The education allowance under the public expenditure survey was good. The settlement for education gives an uplift of 3.5 per cent. and is still in real terms a plus of 0.7 per cent. Resources for schools are up almost 2 per cent. in real terms. The sooner we can take the costs of fighting terrorism totally off the agenda the more we can spend on the important matters of education, health and training. In the education and training areas we are already spending funds that were released from security forces' overtime. We should like to see it possible to take much more out of the security area to invest in the future of our people.
The noble Lord, Lord Williams, asked about the volume of appeals we would expect in Northern Ireland. The record is extremely low compared with the number of appeals in England and Wales. For example, last year there were only four such appeals and the maximum number in any recent year has been 15. That compares with more than 1,000 appeals registered during the first year of operation of the tribunal for England and Wales. Our most generous estimate is that the appeal number in Northern Ireland may increase to some 50 a year under the new legislation because it rightly draws attention to rights which are available to parents. We believe that no problems are likely to arise in funding the tribunal at this level of operation. I assure the noble Lord that it is something of which we have been conscious. In bringing forward legislation later we can learn from practice here. We will be well able to protect the need to deal with them.

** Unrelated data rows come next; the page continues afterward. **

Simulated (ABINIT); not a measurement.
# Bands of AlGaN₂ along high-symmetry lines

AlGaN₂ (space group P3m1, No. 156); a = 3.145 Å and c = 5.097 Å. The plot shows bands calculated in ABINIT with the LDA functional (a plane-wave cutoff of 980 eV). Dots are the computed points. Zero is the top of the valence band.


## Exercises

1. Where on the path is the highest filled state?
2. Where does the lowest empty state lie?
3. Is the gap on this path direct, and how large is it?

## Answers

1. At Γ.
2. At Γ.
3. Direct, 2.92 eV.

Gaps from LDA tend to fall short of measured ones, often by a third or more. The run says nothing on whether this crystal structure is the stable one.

The noble Lord, Lord Holme, asked about individual appeals and precedents. The essential purpose of the special educational needs tribunal is to determine individual appeals made by parents, not to establish precedents for use by boards. However, boards will take account of the tribunal's decisions in so far as these may affect and inform future decisions in similar cases. I shall ensure that my honourable friend takes note of the noble Lord's remarks. The consultation process required by Article 5(2) of the order will include all bodies, groups and individuals with an interest in special educational needs in Northern Ireland. We would find it difficult not to take those needs into account.